In this “No Country For Old Men” thread, among several topics that were discussed, there’s an issue of how No Country may have opened a few doors for filmmakers in terms of leaving various plot/character/motivation/chronology and other such sorts of details either unexplained, unresolved, or just plain hanging, no matter how often you rewatch the movie or how much external material (such as the parent book) one goes searching through for answers.
Whether that’s true or not (and if you have thoughts on that specific issue, please go to the other thread for that) I’d like to get some thinking on movies that have marked such a turning point in how movies have been made. There’s little doubt that Citizen Kane set many standards, both technical and artistic, that are still in fashion today. Other “turning point” movies might include The Wizard of Oz for its use of color and B&W to establish different realities within the story (although it had a few predecessors in that specific sense, Wizard has probably affected more viewers than those older movies have).
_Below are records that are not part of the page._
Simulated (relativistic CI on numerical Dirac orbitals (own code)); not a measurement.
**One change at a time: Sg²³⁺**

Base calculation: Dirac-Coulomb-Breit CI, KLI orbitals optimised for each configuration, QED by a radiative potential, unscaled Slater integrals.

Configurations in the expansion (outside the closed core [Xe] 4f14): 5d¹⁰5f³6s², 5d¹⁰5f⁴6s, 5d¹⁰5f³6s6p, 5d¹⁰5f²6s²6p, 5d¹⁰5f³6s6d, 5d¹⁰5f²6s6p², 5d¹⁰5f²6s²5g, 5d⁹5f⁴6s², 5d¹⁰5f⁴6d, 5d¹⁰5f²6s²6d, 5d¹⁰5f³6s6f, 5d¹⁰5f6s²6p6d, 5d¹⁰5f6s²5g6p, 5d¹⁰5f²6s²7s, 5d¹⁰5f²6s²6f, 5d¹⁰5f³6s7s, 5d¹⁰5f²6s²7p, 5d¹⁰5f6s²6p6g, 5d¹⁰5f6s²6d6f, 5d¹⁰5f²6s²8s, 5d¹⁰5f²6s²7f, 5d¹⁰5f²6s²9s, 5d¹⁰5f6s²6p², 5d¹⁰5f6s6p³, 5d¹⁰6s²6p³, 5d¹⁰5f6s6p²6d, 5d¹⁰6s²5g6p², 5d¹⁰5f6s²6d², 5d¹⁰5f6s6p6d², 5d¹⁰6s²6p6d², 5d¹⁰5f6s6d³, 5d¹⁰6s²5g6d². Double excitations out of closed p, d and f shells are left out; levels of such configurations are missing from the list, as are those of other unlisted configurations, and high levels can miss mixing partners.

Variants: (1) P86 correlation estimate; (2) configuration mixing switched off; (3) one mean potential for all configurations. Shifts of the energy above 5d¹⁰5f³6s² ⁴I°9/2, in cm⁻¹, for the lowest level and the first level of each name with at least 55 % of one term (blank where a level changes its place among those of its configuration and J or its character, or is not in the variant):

In my own movie-going history, Bullitt marks the first movie I can remember where dialog was reduced to a minimum and action, facial expressions, camera work and other methods were used to advance the story. I’ve read reviews that say that the movie is a jumble, without any discernable plot, but I never felt that way the first time I saw it, and still believe it holds up well as a story.
Of course, Pulp Fiction was all the rage 10-14 years ago, with classes being taught on it, with frame-by-frame analysis of all the gimmicks and techniques Tarantino either invented or resuscitated from bygone eras.
I prefer to think that The Usual Suspects was on the cutting edge of a genre that (as far as I know) doesn’t even have a catchy name, even though quite a few movies have emulated aspects of that movie that were new to me in it.
This thread is for exploring such movies in your own experience that, for you at least, represent either a seismic shift or a quantum leap or a point of no return in the world of movie arts and sciences.
Which movies appear at a fork in the road and once you’ve taken that movie’s fork you rarely see other movies going down the other fork, or even back over the original road?
I just saw an old 1958 Gary Cooper movie (Man of the West) with Julie London, Lee J. Cobb, Jack Lord and a few other character actors of the era, that I had seen a long time ago and had remembered as being an above average (though not a Shane or High Noon) Western, and had remembered one bit of dialog along the lines of:
Cooper: I’ll go in to Lasso myself.
Cobb: Okay. Take Trout with you, then.
Cooper: I’ll go in alone.
Cobb: Being with Trout is like being alone.
As it turned out, that was about the only thing I can recommend to anybody about the movie, beyond some nice scenery and some nice Julie London. But one of the reviews mentions how this very movie may have been one of the American Westerns to have influenced Sergio Leone in the rawness of the setting and the level of violence (tame for now, edgy for then) that appeared in the Spaghetti Westerns to follow in the next few years. Who’d have thought that Man of the West might be considered as an example of what this thread is after?